HPCE / hpce-2017-cw5

1 stars 6 forks source link

tbb does not execute all of its tasks in edit_distance #22

Closed natoucs closed 6 years ago

natoucs commented 6 years ago

I run this optimised code for edit_distance:

` tbb::parallel_for( start, end, [&](int j) {

     i =  end2 - (j - start);  //end2 defined outside tbb

     if( s[i-1] == t[j-1] ){ 
        d(i,j) = d(i-1,j-1); 
      }else{
        d(i,j) = 1 + std::min(std::min( d(i-1,j), d(i,j-1) ), d(i-1,j-1) ); 
      }       

} );

`

With a scale from 1 to 20, the reference and optimised always match. From 20 onwards, the outputs are not correct sometimes.

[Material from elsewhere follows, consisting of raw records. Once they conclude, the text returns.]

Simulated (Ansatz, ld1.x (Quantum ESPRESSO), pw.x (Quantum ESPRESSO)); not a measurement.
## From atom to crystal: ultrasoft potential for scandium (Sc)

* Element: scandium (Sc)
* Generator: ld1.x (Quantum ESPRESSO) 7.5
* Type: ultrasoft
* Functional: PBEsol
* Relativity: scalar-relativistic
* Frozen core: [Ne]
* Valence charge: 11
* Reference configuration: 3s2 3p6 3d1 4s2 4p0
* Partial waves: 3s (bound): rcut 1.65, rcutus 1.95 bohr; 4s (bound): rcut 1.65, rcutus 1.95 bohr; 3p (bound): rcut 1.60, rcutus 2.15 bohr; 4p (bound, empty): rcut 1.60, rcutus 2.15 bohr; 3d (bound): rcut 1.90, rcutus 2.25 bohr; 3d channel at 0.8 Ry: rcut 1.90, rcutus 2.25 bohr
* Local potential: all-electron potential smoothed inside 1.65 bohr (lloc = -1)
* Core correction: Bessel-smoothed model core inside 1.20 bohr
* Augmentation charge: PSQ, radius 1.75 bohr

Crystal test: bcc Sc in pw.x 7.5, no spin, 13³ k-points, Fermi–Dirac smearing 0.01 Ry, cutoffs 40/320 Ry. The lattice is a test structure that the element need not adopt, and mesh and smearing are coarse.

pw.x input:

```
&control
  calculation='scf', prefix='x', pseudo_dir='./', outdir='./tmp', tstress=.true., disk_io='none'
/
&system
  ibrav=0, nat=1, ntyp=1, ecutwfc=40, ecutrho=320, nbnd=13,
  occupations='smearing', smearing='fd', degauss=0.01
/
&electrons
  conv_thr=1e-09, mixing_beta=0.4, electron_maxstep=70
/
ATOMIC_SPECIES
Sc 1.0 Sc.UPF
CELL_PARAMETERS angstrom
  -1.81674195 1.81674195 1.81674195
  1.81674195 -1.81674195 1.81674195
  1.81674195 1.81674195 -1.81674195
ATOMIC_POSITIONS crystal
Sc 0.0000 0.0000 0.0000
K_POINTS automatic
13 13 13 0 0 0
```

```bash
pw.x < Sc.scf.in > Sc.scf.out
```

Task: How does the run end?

When I look into why, it seems some random indexes in the middle of the table have the value '0' (whereas they are surrounded by positive numbers only). An example for scale 20: screenshot from 2017-11-15 12-16-31

This could happen if tbb had not executed this task because I did not lay out my iteration space properly.

However when I look into the list of indexes tbb went through, the '0' value indexes are there, which means tbb run the task for that value of (i,j) but did not assign d(i,j) a value with the if/else.

How is that possible ? Why would a tbb task terminate before doing all it is supposed to do ? Should I use a more primitive form of tbb to have more control ?

crypto-perry commented 6 years ago

Well the chunks are not independent and you have no synchronization on shared resources. You can imagine when the second chunk starts all the values in the previous row are 0 as they were not yet filled by the computation of the first chunk. Hence the 0's you see.

natoucs commented 6 years ago

I think you misunderstood the problem. You do not take into account my outputs are equal most of the time. The problem arises sometimes when I scale up.

  1. the chunks are independent as the top left 3 squares needed are already computed (diagonal iterations)
  2. what do you mean by 'synchronization on shared ressources' ?
  3. there is only one 0 that appears in the table and it propagates to the output, making it incorrect. The rest of the table is the same as the reference table.

The only problem I am trying to solve is why tbb does not execute fully this 1 task out of 1000. This 1 error causes the answer to be wrong while the 999 other tasks work properly with no race condition and similar values to the reference.

The possibility I see right now is: two tasks are trying to reach out to the value of d(i-1,j) or d(i,j-1) at the same time, eventually causing one to not be able to access the value. Would that be possible ? Probably that is what you are referring to for point '2'.

natoucs commented 6 years ago

Ok got it !

The only thing I needed to change was to add int in front of i. (int i =... was declared outside of tbb).

Indeed, one needs to redeclare inside tbb a variable that is read-shared so that each parallel task is able to use it without creating a race condition.